The summer camp registered in February starts the same week as the family beach trip booked in November. The kid wants both. The family budget supports one. Somebody is going to be unhappy.
A small hierarchy that helps.
Family time wins for kids 12 and under. This is the years-pass-fast period. The week at the lake or the cousins’ house or grandparents’ is rarely repeatable. The skills camp will exist next summer. Most camps will refund or partially refund a missed week if you call in advance. Take the family week.
Camp wins when the kid is 13 to 15 and the camp is high-value. A specific recruiting-focused camp at a target school, or a national-team development camp, or a long-running program the kid has been working toward. At this age, the kid’s identity is forming around their sport, the camp matters more, and the family vacation can flex to a different week.
Both parents have to be aligned before the conversation with the kid. Most of the family conflict in this scenario comes from one parent privately favoring the camp and the other privately favoring the vacation, then both pretending to be neutral when the kid asks. Pre-agree.
Don’t make the kid choose. Putting the call on the kid creates guilt either way. The grown-ups make this call. Tell the kid the answer cleanly: “We’ve decided we’re doing the family week and we’ll find a different camp later,” or “We’ve decided you’re going to the camp because it matters this year, we’ll plan something else as a family.”
If the call is the camp, do something special as a family that summer instead. A long weekend, a day trip, a project together. The kid who skips the family vacation should still feel like the family did something together that summer.
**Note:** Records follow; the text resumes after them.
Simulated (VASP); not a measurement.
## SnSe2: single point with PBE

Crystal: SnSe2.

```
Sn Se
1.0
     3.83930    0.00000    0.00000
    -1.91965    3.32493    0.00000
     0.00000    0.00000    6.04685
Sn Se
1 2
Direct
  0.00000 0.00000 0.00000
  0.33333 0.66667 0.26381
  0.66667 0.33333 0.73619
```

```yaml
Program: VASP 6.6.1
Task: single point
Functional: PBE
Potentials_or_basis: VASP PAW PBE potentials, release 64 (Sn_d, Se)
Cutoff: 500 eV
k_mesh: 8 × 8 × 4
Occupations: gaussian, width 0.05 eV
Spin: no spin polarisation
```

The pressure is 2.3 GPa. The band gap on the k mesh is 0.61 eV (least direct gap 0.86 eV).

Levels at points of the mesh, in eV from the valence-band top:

If the call is the vacation, do not pretend the camp didn’t matter. “I know you wanted to go. We’re going to make sure you get to a camp like this one next year.” Specific commitment beats vague reassurance.
The trade-off itself is normal. The damage is usually in how it’s handled, not in the choice itself. Most kids look back at the family vacations as the better summer memories. They do not, in adulthood, remember the specific summer skills camp they missed.